Keyword stuffing is a practice in which webmasters load their pages with instances of commonly searched for keywords. The practice is designed to direct traffic to the site by raising the site's ranking in search results, in the hopes of increasing site income. However, keyword stuffing can be an unwise choice; many search engines penalize for keyword stuffing, and they use complex algorithms to detect signs of keyword stuffing, even when it is cleverly done.
The most obvious instance of this practice would be inserting the keyword into a block of text. Often, the author takes the time to make the text look reasonably plausible, in the hopes of avoiding penalization by a search engine. For example, if the webmaster knew that the keyword “wicked goat” was commonly searched for, he or she would try to load it onto a page as many times as possible.
More commonly, keyword stuffing is accomplished by hiding the keyword, so visitors don't see it, but search engines do. Keywords can be hidden in meta tags, and they can also be embedded on a page, in text which is the same color as the background so that it is invisible to the user, or in more crafty ways. In many instances, the keywords are not even related to the content on the site; they are just designed to elevate search rankings so that users will visit, generating advertising revenue. While some amount of keyword stuffing is considered legitimate and even smart Search Engine Optimization (SEO), webmasters who go overboard give the practice a bad name.
Before search engines wised up to the practice, they would return stuffed sites when users searched for common keywords. Users would assume that the site was relevant, since it was in the first page of search results, and they would click on the link. At best, the site might be a bunch of nonsense with interspersed ads; at worst, it might load harmful software on the user's computer. The practice could be extremely frustrating for people trying to browse the web for information, and as a result, search engines refined their algorithms to use a number of markers when determining how relevant a site is.
Most search engines will flag sites with an unusually high number of keywords, terming them spam, rather than legitimate websites, leading to the alternate slang term “spamdexing” to refer to keyword stuffing. In the instance of “wicked goat” above, there are really only so many times that such a phrase could be mentioned in a legitimate web article; if a search engine found 40 instances of the term on a single page, it might assume that the page had been stuffed.

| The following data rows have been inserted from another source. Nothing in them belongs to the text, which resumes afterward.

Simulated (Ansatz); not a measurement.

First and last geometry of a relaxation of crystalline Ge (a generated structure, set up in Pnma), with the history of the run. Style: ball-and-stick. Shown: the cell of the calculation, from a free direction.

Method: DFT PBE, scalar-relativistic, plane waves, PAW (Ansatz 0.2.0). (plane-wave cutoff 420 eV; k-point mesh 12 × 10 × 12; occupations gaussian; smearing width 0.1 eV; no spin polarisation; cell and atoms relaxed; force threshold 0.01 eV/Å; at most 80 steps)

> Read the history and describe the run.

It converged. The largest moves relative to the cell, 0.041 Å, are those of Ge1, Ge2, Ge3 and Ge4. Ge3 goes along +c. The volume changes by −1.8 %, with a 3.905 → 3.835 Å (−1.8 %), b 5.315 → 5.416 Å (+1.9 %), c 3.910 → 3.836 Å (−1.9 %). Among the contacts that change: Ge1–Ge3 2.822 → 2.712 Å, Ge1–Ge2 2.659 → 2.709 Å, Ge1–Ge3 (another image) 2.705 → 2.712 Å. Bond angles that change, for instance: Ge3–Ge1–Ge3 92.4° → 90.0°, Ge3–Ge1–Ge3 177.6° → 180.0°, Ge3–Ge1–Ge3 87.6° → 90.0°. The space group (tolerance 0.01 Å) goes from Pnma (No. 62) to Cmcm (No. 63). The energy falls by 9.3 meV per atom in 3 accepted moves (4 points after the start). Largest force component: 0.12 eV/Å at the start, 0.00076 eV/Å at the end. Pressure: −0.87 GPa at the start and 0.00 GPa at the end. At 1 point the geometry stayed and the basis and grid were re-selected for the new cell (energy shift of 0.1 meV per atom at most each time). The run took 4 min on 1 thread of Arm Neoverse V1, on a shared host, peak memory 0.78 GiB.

In a variation on keyword stuffing, some webmasters put the same site up at multiple domains. While mirroring a site is a perfectly reasonable way to handle high volumes of web traffic, 20 sites advertising sports equipment in exactly the same text are not necessarily legitimate. Webmasters can also use these sites to create links, which can also raise search engine rankings. As a result of this practice, many search engines look at the source of links to a site to determine whether they are valid, or merely spamming tools.